Dear Wayne & Wanda,
You missed an alternative solution. We have a similar issue. My wife is a physician and I work in state government. We got married later in life and we both wanted to keep our financial lives separate. Our solution? She (and the bank) owns the house. However, I pay her rent at the market rate as if I were a roommate. She sees her home as an investment; I see it as a place to live. There is no particular reason why we need to have both our names on the deed or mortgage.
Also, we have very different views about investments and risk. So we do our own investments. Finally, we have a joint account for joint expenses each month and we both put in equal amounts. The result? We never have disagreements about money.
You just have to think differently.
High-earning women who are achieving and ambitious will never be satisfied with a wimp who is already satisfied with his station in life. Their peers or friends will be limiting their social life. Who is the trophy in this relationship? Reminds me of Demi Moore and her boy toys.
Wayne says: Rich, that's great. And Art, that's rich.
Hey, every situation is different. And remember, these two are just starting their life, planning to move in together. Man is poor and insecure about it; woman is not-so-poor and dreaming big; both are seemingly young, so they're a long way from having to talk about mortgages, investments and bank accounts. But, like I said initially, this is the time to have a real talk about how and if the relationship as a whole can work now, which will pave their journey into the future together.

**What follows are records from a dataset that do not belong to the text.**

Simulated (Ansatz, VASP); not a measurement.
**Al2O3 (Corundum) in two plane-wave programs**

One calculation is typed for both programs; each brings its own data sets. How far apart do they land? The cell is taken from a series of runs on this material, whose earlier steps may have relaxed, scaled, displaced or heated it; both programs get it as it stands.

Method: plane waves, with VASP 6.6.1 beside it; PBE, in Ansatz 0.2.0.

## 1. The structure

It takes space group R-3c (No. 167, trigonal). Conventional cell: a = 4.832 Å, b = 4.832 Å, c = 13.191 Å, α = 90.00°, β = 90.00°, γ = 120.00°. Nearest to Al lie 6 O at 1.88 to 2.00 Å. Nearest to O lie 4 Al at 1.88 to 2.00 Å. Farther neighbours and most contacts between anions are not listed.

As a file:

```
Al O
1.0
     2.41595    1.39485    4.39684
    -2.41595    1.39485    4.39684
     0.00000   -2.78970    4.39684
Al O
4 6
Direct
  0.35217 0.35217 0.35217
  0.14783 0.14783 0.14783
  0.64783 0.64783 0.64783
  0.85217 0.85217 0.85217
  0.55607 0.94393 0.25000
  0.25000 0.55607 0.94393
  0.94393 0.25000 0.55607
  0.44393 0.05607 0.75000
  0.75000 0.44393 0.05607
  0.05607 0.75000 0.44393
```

And leave Demi out of this -- most of her high-profile boy toys have been just as successful in their Hollywood careers as she has been... though neither Bruce or Ashton could ever pull off "Striptease."
Wanda says: Even couples that bring home about the same income may substantially disagree on what to do with it. Investment choices, vacation destinations and which zip code to reside in can prove incredibly divisive. Rich and his missus recognized that and rather than let it split them up later, they simply divided everything up from the get-go. That wouldn't work for everyone, but for Rich, sounds like a score.
However, most couples confronting a wage gap will encounter obstacles early on, too soon for talk of mortgages, joint savings accounts and long-term fiscal goals. Instead, short-term money-related decisions create potential problems. Maybe he wants Club Paris every week and she's happy with Taco King. Or, in the case of our couple who wrote in, he'll take a Fairview fourplex and she wants a Bootlegger's Cove condo. In the infancy of any coupling, Wayne nailed it: talk about money, communicate about expectations and work together to find middle ground and compromise.
Now, as to Art's comments: Personally, I'd like to believe that a wealthy, successful woman can be happy with a man who has less money and success. After all, financially stable and career-driven men have long paired with females who earn smaller paychecks and have lower profile jobs without issue. Is imbalance of wealth and power only a problem if the woman is on top? Tsk tsk.